IOActive, provider of application security and risk management services, said in a report that digital smart grid technologies, designed to allow for increased efficiency and reliability, are vulnerable to common cyberattacks, such as malicious code, buffer overflows and protocol tampering.

That means products such as smart meters, which can be connected to appliances and enable two-way communication between homes and the utility companies, could provide entryways for malicious individuals -- resulting in extortion attempts or even blackouts.

"It increases the attack surface," said Josh Pennell, IOActive's president and CEO. "Something that used to be behind lock and key is open to the American public. You are encouraged to participate, in fact."

But Pennell said smart grid manufacturers may not be thinking about security.

"It's first to market wins," he said. "They'll deal with security later."

As a result, Pennell, who presented his company's findings to the U.S. House Committee of Homeland Security last week, called on vendors to utilize a framework similar to Microsoft's Trustworthy Computing Security Development Lifecycle model, used to develop the company's software. Plus, vendors must perform actions such as penetration testing and provide clients with white papers before rolling out their offerings, he said.

With $4.5 billion earmarked to develop the smart grid under the nation's economic stimulus bill, $10 million is going to the U.S. Commerce Department's National Institute of Standards and Technology (NIST) to facilitate the development of standards around the interoperability and security of the technology.

Mark Bello, a NIST spokesman, told SCMagazineUS.com on Monday that developing guidelines will require a lot of collaboration among many different entities.
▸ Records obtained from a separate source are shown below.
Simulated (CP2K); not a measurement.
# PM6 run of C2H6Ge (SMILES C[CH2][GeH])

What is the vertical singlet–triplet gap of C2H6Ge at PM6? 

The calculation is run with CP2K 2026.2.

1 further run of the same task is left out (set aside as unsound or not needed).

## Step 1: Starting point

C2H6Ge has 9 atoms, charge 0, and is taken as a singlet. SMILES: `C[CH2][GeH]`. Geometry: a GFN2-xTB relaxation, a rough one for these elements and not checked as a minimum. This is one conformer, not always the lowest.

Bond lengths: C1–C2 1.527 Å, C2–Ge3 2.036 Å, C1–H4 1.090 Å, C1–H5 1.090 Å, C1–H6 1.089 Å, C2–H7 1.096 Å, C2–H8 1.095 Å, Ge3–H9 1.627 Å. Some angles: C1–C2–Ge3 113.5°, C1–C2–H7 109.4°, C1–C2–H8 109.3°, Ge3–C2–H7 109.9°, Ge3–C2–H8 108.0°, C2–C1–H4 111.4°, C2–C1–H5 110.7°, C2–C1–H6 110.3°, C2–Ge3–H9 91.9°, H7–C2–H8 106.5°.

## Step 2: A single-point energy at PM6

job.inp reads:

"When you introduce the ability to interoperate, you don't want to also introduce the opportunity for security threats and breaches," he said. "It's a back-and-forth process that involves working with a lot of parties and getting them to a level where everyone is satisfied."

Once the standards have been created, the North American Electric Reliability Corp. (NERC), authorized by Congress to regulate the bulk power system, could decide whether to make them requirements. A NERC spokeswoman could not immediately be reached for comment.